Mortgage security focused investment manager Bayview Asset Management, LLC has returned to the catastrophe bond market for its second transaction, as the investor seeks upwards of $150 million of parametric earthquake protection from a Sierra Ltd. (Series 2021-1) cat bond deal.
Bayview entered the catastrophe bond market in late 2019 with a $225 million Sierra Ltd. (Series 2019-1)transaction, sourcing parametric insurance protection from the capital markets for its Cayman Islands based Bayview MSR Opportunity Master Fund, LP mortgage focused investment strategy.
This demonstrated a way for large asset holders and owners to carve out catastrophe risks from their portfolios and transfer them to the capital markets using parametric triggers and insurance-linked securitization technology.
It was seen as one of the landmark catastrophe bond transactions that completed in the record year for the market in 2020, as never before has an investment manager looked to cat bonds as a way to carve out specific risks from investment portfolios, something that shows what might be possible for those dealing with catastrophe and also climate exposures in portfolios of investment and physical assets.
Now, Bayview Asset Management is back looking to expand its capital markets backed earthquake insurance protection with a second catastrophe bond, a currently $150 million Sierra Ltd. 2021-1 transaction.
This is also the first new catastrophe bond to hit the market in 2021.
Once again, the risk transfer counterparty is the Bayview MSR Opportunity Master Fund, LP mortgage focused investment strategy operated by the asset manager.
The Sierra Ltd. Bermuda domiciled special purpose insurer (SPI) will look to issue two classes of notes, that will be sold to investors and the proceeds used to collateralize underlying insurance or reinsurance like risk transfer agreements between the counterparty and Sierra.

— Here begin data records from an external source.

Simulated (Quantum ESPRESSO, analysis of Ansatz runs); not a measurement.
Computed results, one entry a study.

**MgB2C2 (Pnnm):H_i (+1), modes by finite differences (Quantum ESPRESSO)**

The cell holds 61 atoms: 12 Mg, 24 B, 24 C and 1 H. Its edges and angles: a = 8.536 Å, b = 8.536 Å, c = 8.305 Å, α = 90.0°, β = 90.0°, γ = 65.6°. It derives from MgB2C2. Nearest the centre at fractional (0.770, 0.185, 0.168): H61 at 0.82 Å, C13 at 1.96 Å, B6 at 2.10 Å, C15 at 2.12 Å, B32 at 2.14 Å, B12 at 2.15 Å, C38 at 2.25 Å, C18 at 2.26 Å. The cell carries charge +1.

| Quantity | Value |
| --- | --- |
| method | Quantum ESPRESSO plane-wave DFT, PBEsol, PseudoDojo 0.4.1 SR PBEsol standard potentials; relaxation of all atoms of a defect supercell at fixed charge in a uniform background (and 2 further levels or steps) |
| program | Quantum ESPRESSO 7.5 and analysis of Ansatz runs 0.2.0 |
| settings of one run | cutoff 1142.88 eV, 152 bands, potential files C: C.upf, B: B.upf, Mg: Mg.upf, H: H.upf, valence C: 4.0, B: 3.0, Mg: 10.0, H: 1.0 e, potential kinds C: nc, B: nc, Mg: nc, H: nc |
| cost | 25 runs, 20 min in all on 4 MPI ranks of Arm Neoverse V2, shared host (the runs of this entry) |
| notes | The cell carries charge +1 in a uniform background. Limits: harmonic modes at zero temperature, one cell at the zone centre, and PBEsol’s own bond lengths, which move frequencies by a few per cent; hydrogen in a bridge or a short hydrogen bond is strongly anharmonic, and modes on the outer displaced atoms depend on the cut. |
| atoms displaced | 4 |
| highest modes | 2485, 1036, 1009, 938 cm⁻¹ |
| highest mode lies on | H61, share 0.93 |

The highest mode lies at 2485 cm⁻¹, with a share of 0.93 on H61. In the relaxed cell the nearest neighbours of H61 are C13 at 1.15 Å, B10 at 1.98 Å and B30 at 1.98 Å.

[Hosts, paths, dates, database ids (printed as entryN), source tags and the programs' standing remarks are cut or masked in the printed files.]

These Sierra Ltd. cat bonds are particularly interesting as no fronting reinsurance counterparty is used. Instead the risk transfer contract is directly between the Bermuda SPI and the cedent, in this case a Cayman Islands investment fund.
That’s interesting because it demonstrates that capital markets sources of risk, insurance and reinsurance capital can be reached through a direct transaction between the issuing SPI vehicle and the sponsor, suggesting corporate sponsors could also achieve this for parametric or index based risk transfer (or perhaps utilise a captive if they want indemnity protection).
The Sierra 2021-1 catastrophe bond will provide Bayview’s investment fund with parametric earthquake insurance protection across the U.S. states of California, Oregon, South Carolina and Washington, we understand.
These are the same states covered as in the first Sierra cat bond, representing where Bayview’s greatest concentration of earthquake exposure in its mortgage portfolios lies.
Coverage is on a parametric trigger and per-occurrence basis across a three year term, sources said.
Sierra Ltd. will issue a $100 million Class A tranche of notes that will have an expected loss of 0.79% and are being marketed to investors with a coupon in a range from 3% to 3.25%, and a $50m million Class B tranche of notes that are riskier with an initial expected loss of 2.71% and coupon price guidance of 5.25% to 5.75%.
These are the same initial expected loss figures as were seen in the first Sierra Ltd. transaction, suggesting that Bayview understands where its pain points would be and knows where contingent sources of capital are best structured to respond for it, if a major earthquake occurs.
The first Sierra cat bond saw its Class A notes price at 3.25% and Class B notes price at 5.75%, so the top-end of the ranges for this second issuance. As a result, it will be interesting to see where it settles.
We continue to believe that it’s only a matter of time until more catastrophe bond transactions of this kind come to market.
Think of the GSE’s, mortgage holding banks and investors, as well as corporate giants (Google et al) with thousands of staff and high-value infrastructure located in earthquake hot spots, investment giants (holders and also owners of assets) carrying huge climate and catastrophe exposure in their portfolios, or even the natural disaster risks faced by government-owned portfolios of infrastructure, as well as numerous other use-cases.
These Sierra Re catastrophe bonds are an example of a large asset holder using the insurance-linked securities (ILS) market, with a cat bond structured to use a parametric trigger, as an efficient way to access a source of capital market backed disaster insurance funding, that will pay-out contingent on the occurrence of a specified event.
This is a use-case we’ve been championing for years, explaining that mortgage holders such as the two government-sponsored enterprises (GSE’s) Fannie & Freddie should transfer their earthquake risk, that banks exposed to mortgage loans should cover their natural disaster exposures or mandate customers do, and that there are climate or natural related peril exposures embedded in asset portfolios that could (perhaps should) be hedged and transferred.
We look forward to seeing more such transactions come to market over the coming years.